Monday, February 13, 2006

Like Mother, Like Daughter, Like (Grand)Son

Isaac read the word "milk" on Saturday while we were at the grocery store.

He is 21 months old.

He is not involved in any experimental early-reading programs.*

Yes, I know you don't believe me. I wouldn't believe me if I were you either, but it's true.

We were in the baking aisle, with the condensed and powdered milk. We don't use powdered milk. There's a box of it waaaay in the back of my pantry in case of some milk shortage disaster, but as no such disaster has yet occurred, Isaac has not had occasion to be introduced to the concept of milk-as-powder.

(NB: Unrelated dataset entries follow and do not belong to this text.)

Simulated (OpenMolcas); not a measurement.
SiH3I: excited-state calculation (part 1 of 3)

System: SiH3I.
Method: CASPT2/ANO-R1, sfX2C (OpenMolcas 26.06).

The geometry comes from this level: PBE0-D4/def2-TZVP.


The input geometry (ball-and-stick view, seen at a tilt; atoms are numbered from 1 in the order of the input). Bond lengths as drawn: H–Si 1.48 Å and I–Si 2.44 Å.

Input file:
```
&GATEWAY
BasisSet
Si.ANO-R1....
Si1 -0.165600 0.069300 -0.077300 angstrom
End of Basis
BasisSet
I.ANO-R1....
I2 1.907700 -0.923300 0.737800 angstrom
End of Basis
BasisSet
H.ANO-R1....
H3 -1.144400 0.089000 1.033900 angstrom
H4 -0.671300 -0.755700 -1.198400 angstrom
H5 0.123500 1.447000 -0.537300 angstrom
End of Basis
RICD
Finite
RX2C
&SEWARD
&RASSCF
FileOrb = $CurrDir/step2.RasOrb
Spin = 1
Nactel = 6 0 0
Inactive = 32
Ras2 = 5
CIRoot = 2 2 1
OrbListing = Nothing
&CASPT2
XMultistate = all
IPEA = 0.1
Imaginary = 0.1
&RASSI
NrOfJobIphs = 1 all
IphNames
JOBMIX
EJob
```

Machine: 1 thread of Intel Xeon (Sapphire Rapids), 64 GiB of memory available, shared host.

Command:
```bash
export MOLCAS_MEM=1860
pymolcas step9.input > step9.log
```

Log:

Isaac was toddling along in the isle, holding his father's hand. He stopped, and pointed to a box of generic brand powdered milk that had no pictures of anything related to milk on it. He pointed at the letters on the box, that, in a very ordinary sort of typeface, spelled MILK, and said "Milk!"

His dad was there, I was there. WE BOTH SAW IT!

Much to my anti-consumerist chagrin, the boy has already been recognizing certain corporate logos and signs for a couple of months now. It started with Burger King (also known as the only restaurant he is willing to eat things at). One day he pointed to the Burger King logo on a toy he had gotten with a kids meal there, and said "Fries!" I told him that indeed, that was the logo of the place we often went to get fries, but that in fact, it said "Burger King," which was the name of the restaurant, not what they served there.

Now when we go there, he points to the logos on the cups and the bags and says, "Burger King," and smiles at everyone in earshot very proudly. He also recognizes the logos for Sesame Street, Disney, PBS, NBC, and Charter Cable, even though I swear I don't let him watch that much television. He recognizes the Scholastic logo from some of his books (though sometimes he gets confused and calls it "Clifford"). He recognizes the Kraft logo, too, but he calls it "Bag of cheese!" (I have tried to use this confusion to my advantage to get him to try foods made by Kraft that are not, in fact, shredded cheese, but so far I have had no luck in that endeavor).

But recognizing logos, of course, is not quite the same as reading.

He also recognizes and can easily name every letter of the alphabet, as well as numerals from 0-9. He got really good with these a couple of months back when we bought some alphabet and numeral refrigerator magnets.

But knowing the names of letters and numbers is not the same as reading.

And he pretends to read his favorite books himself now, and sometimes remembers to say a fair number of words from the stories.

But repeating words he's heard me read a thousand times because he knows they're supposed to be there is not the same as reading.

This is the first time we have ever seen him actually, seriously, definitively read a word.

I know you probably STILL don't believe me, but I'm recording it here anyway so I can prove to Isaac when he's older that he really DID start reading before he was two, and it's not just that my memories of his early childhood have been clouded in the years since by motherly love.

(By the way-- Sorry I went behind your back and told all those people you talked to about how I started reading before I was two that your memories were just clouded by motherly love, Mom. Touche).

Looks like we might have a third-generation literature major on our hands.

Maybe this one will get lucky and actually have enough discipline to write famous novels!

Of course, I'm pretty sure his dad is still rooting for him to either be a world class hockey player or a computer engineer . . . **

* Unless you count his father's obsession with Wheel of Fortune.
** Edit: Upon reading this, John insists that he only likes watching strangers on skates beat each other up. He claims he does not want acually to see his own son getting beaten by people on skates. But you wouldn't guess this from the way he's taught Isaac to jump up and down screaming "GOAL!" Or from the hockey-themed clothing he has encouraged Isaac to pick out at the store . . .


Andrea said...

Wow, and I thought I was pretty good starting to read at age 4. That's phenomenal! And yes, I do believe you. Kids amaze me every day.

Jaelithe said...

It is phenomenal! And yet, somehow I think I'd trade those advanced reading skills of his for advanced EATING skills in a heartbeat . . .

(After all, my advanced reading skillz just made the other kids in kindergarten want to beat me up, so then they had to skip me to first grade, where all the kids still wanted to beat me up cuz I was little.


Still, at least I can be reassured that his penchant for self-starvation has not yet adversely affected his brain . . .

Lisa said...

Your hubby is a computer engineer? Mine too. How wild.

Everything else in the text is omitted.